The volatility in initial claims continues: after last week's drop to 282K [14]pulled the heavily-watched number back under 300K, this week we have seen even less layoffs, with the DOL reporting that only 268K claims for unemployment benefits were filed in the past week, well below the 286K expected. The 4-week moving average was 285,500, a decrease of 14,750 from the previous week's revised average. The previous week's average was revised up by 3,250 from 297,000 to 300,250.

It is not surprising that the state with the biggest jump in initial claims was in Texas which accordinng to the DOL was the only state that had a 2K+ increase in claims: to be expected for the state most exposed to the Oil recession.
And while it is no secret that US labor data leave much to be desired it was today's trade data that will shock many, after the BEA reported that in February, the US trade deficit collapsed to just $35.4 billion, a 17% plunge compared to the $42.7 billion January revision, and far below the $41.2 billion expected. The $7.3 billion drop in the deficit was the largest since the $8.3 billion drop posted in June of 2013. And even more notable: the total February deficit was the lowest since October 2009!

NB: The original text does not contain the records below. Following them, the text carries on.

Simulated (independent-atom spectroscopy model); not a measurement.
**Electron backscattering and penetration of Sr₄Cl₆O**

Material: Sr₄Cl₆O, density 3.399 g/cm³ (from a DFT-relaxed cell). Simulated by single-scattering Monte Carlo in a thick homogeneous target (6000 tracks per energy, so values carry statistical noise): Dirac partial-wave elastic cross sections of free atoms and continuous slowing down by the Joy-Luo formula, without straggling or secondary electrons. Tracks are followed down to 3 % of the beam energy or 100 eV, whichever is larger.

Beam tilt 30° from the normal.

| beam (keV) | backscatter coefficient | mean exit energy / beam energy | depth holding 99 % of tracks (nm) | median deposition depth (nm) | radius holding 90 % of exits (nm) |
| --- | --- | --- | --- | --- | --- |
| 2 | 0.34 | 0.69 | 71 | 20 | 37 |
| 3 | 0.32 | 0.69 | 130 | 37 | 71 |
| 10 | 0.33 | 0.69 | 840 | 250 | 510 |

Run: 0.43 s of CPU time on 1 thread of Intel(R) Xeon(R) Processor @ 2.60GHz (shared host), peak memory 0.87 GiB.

How did this happen? The answer: coordinated contraction but while exports dropped by $3 billion in February to $186.2 billion, it was the collapse in imports, which plunnged by $10.2 billion, or 4.4%, to $221.7 billion, that was a flashing red light, and suggests that either the California port strike truly did a number on the US economy, or that the US economy has slowed down far more sharply than anyone had expected.
The breakdown:
- Trade deficit fell 16.9% in Feb.
- Trade deficit excluding petroleum at $27.37b in Feb.
- Imports fell 4.4% in Feb. to $221.69b from $231.92b in Jan.
- Exports fell 1.6% in Feb. to $186.25b from $189.24b in Jan.
A look at just US oil imports:
- Feb. non-crude petroleum imports narrowed to $3.8b from $4.5b m/m; 28.3% of total petroleum imports
- Crude oil imports averaged 6.859m b/d in Feb. compared to 7.186m b/d in Jan.
- Oil imports from OPEC fell to 34.7% of the total
- Oil imported from Canada and Mexico was 55.9% of total in Feb. vs 53.0% in Jan.
- Petroleum deficit in real dollars at $9.92b in Feb.
- Petroleum exports fell in real dollars to $7,456b in Feb. after $8,536b in Jan.
The full details from the BEA [16]:
The U.S. monthly international trade deficit decreased in February 2015 according to the U.S. Bureau of Economic Analysis and the U.S. Census Bureau. The deficit decreased from $42.7 billion in January (revised) to $35.4 billion in February, as imports decreased more than exports. The previously published January deficit was $41.8 billion. The goods deficit decreased $7.4 billion from January to $55.2 billion in February. The services surplus decreased $0.1 billion from January to $19.7 billion in February.
Exports
Exports of goods and services decreased $3.0 billion, or 1.6 percent, in February to $186.2 billion. Exports of goods decreased $2.9 billion and exports of services decreased $0.1 billion.
- The decrease in exports of goods reflected decreases in capital goods ($1.7 billion), in industrial supplies and materials ($1.4 billion), and in automotive vehicles, parts, and engines ($1.1 billion) that were partly offset by an increase in consumer goods ($1.3 billion) was partly offsetting.
- The decrease in exports of services reflected decreases in transport ($0.2 billion), which includes freight and port services and passenger fares, and in financial services ($0.1 billion) that were partly offset by increases in other business services ($0.1 billion) and in travel (for all purposes including education) ($0.1 billion).
Imports
Imports of goods and services decreased $10.2 billion, or 4.4 percent, in February to $221.7 billion. Imports of goods decreased $10.3 billion while imports of services increased less than $0.1 billion.
- The decrease in imports of goods mostly reflected decreases in industrial supplies and materials ($4.4 billion), in capital goods ($2.6 billion), and in automotive vehicles, parts, and engines ($1.7 billion).
- The increase in imports of services reflected an increase in travel (for all purposes including education) ($0.1 billion) that was mostly offset by a decrease in transport ($0.1 billion).
Goods by geographic area (seasonally adjusted, Census basis)
- The goods deficit with Japan decreased from $6.5 billion in January to $4.3 billion in February. Exports increased $0.1 billion to $5.4 billion and imports decreased $2.1 billion to $9.7 billion.
- The goods deficit with China decreased from $29.3 billion in January to $27.3 billion in February. Exports decreased $1.5 billion to $9.0 billion and imports decreased $3.5 billion to $36.3 billion.
- The balance with OPEC countries shifted from a deficit of $1.2 billion in January to a surplus of $0.3 billion in February. Exports increased $0.3 billion to $6.4 billion and imports decreased $1.3 billion to $6.0 billion
So is a soaring US dollar good for the economy and for the US trade balance? No. But what the data above reveal is that while US exports slowed, imports slowed even more as the global contraction spills over to all American trade partners.